A digital matrix of words and numbers, spreadsheets are often portrayed as boring. What if I told you it's the key to getting everything you ever wanted in IT?
Rows and rows of indecipherable part numbers, item descriptions, quantities, and discount rates. They show up as an attachment in your inbox along with a message asking you to review them and provide your feedback. You click the file and scratch your head. Don't be afraid — it's just a matter of getting literate.
I started my love affair with parts lists when I found the Grainger catalogs lying around the communications shop in the Marine Corps. They sold everything you could think of for an office environment, from cardboard boxes to safes, ladders to toilet paper. If you had the budget, you could make your order and in a few days or weeks you could unwrap your little office present.
If you don't run an office or aren't in logistics or procurement, ordering can seem like a foreign task that you should stay away from. In fact, the sooner you understand this part of the IT process, the sooner you are more valuable to the organization.
Start with the Part
The star of the spreadsheet is the part number, or SKU. The vendor will use a unique identifier that allows them to know exactly what you need. These can be difficult to decipher — software subscription SKUs can be the worst. Vendors typically provide a guide showing the methodology used. When in doubt, ASK.
Descriptions Can Be Misleading
The least helpful descriptions are garbage acronyms that take another guide to decipher. The best are plain English with technically important details — hard drive size in GB/TB, voltage/watt rating of a PSU, cable type/gauge/rating. Bonus points for vendors that include those specs directly in the description.
How the Money Flows
Part numbers on the left, descriptions next, then columns of numbers — lead time, quantity, dollar amounts, discount rates. Confirming discount rates, ensuring the quantity is 10 and not 100 — the devil is in the details. Project schedules can be sunk by not taking the time to confirm.
To most non-technical people, the money is all they'll pay attention to. This provides a tremendous opportunity to make new friends.
Build for Success
Useful additions to a BOM beyond the basics: per-rack info, average power consumption and capacity, RU count, power outlet count, rack depth, copper and fiber interface count, interface speed.

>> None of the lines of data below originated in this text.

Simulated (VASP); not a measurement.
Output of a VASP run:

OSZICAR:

Understanding how the procurement process works gives you insights into parts of the business critical for middle and upper-level positions. Literacy with equipment AND procurement is a career-elevating skill.
The next time a spreadsheet full of part numbers shows up in your inbox, don't scratch your head. Dig in. Learn the language. It's how you get the new toys — and more importantly, it's how you become the person who decides which toys the organization gets next.